“‘The bloody Writing is for ever torn’: Domestic and International Consequences of the First Governmental Efforts to Abolish the Atlantic Slave Trade”
August 8–12, 2007 • Accra and Elmina, Ghana
Hosted by The Historical Society of Ghana and the University of Cape Coast
Many people and organizations have contributed intellectually, financially, and organizationally to the making of this conference. Without their willingness to think hard, work hard, and give generously, “The bloody Writing is for ever torn”: Domestic and International Consequences of the First Governmental Efforts to Abolish the Atlantic Slave Trade would have remained just another idea, a wishful dream. An enormous variety of contributors have made this conference happen, and the Omohundro Institute of Early American History and Culture thanks all of them for becoming partners with us in this endeavor.
Once the Omohundro Institute of Early American History and Culture decided to convene an international scholarly conference to examine the global and domestic ramifications of the decisions made in 1807 by Great Britain and the United States to end, respectively, the trade in and the importation of slaves, the critical question became where such a meeting should be held. A series of suggestions from the Institute’s staff, particularly those made by Dr. Fredrika J. Teute, persuaded the director, Dr. Ronald Hoffman, to consult with scholars of African history to determine the feasibility of holding such a meeting in Africa. Their emphatic endorsement of the concept reinforced the Institute’s conviction that although the effects of the coincidental decisions taken by England and the United States reverberated throughout the Atlantic world, the most profound consequences occurred in Africa. Hence, the Institute began planning to convene in Ghana, on the historic “slave coast,” a conference that would examine the national and international contexts of the transatlantic slave trade at the end of the eighteenth century, the changing circumstances that underpinned the call for its abolition, and the resolutions of some of the trade’s original instigators and greatest beneficiaries to outlaw participation in it. As the site for the meeting, the Institute chose Elmina, where a slave trading fort, initially built by the Portuguese in 1482 and held successively by the Dutch, the Danes, the Swedes, and the English, still stands.
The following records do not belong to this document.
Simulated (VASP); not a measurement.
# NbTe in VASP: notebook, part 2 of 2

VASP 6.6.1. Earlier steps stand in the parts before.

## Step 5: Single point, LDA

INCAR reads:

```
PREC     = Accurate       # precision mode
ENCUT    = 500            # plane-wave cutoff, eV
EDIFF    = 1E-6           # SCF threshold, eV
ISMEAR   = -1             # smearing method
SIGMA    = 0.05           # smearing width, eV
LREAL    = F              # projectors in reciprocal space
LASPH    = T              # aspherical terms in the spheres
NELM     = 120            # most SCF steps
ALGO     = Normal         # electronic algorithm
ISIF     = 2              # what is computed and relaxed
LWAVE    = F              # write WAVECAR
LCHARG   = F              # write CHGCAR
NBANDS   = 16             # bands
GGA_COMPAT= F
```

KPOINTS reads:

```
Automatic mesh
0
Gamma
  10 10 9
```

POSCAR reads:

In September 2005 Dr. Hoffman joined Harvard University’s Professor Emmanuel Akyeampong in his native Ghana to make the initial arrangements for holding the conference there. Professor Akyeampong scheduled a series of meetings to discuss the project with members of university faculties and public officials in Accra and Cape Coast—Professor Akosua A. Perbi, Professor Yaw Bredwa-Mensah, and Dr. Takyiwaa Manuh of the University of Ghana; Dr. Irene K. Odotei, president of The Historical Society of Ghana; Professor George Hagan, Minister of Culture; and Professor Kwadwo Opoku-Agyemang of the University of Cape Coast were particularly helpful and supportive, and their enthusiasm and offers of cooperation sealed the bargain. The Historical Society of Ghana and the University of Cape Coast agreed to co-host the meeting, Dr. Odotei formed a Local Arrangements Committee and brought Ms. Aurora Nuno-Amarteifio of Ramel Business Services Ltd. on board, the Omohundro Institute drafted a Call for Papers, and an idea began its transformation into a reality.
That transformation could never have occurred without the commitment and generosity of: The College of William and Mary and The Colonial Williamsburg Foundation, the Omohundro Institute’s two permanent sponsors; The Gilder Lehrman Center for the Study of Slavery, Resistance, and Abolition at Yale University; The Gilder Lehrman Institute of American History; The Reed Foundation; The W. E. B. Du Bois Institute for African and African American Research at Harvard University; and The Wilberforce Institute for the Study of Slavery and Emancipation at the University of Hull. The financial resources provided by these donors have underwritten the considerable costs of mounting a conference that is global in terms both of the topics addressed and of the distances traveled by the participating scholars. It must also be noted that many of these presenters have received extremely important travel support from their respective universities, and for this critical assistance the conference organizers are enormously grateful. We also thank UNESCO for the consultative advice it provided.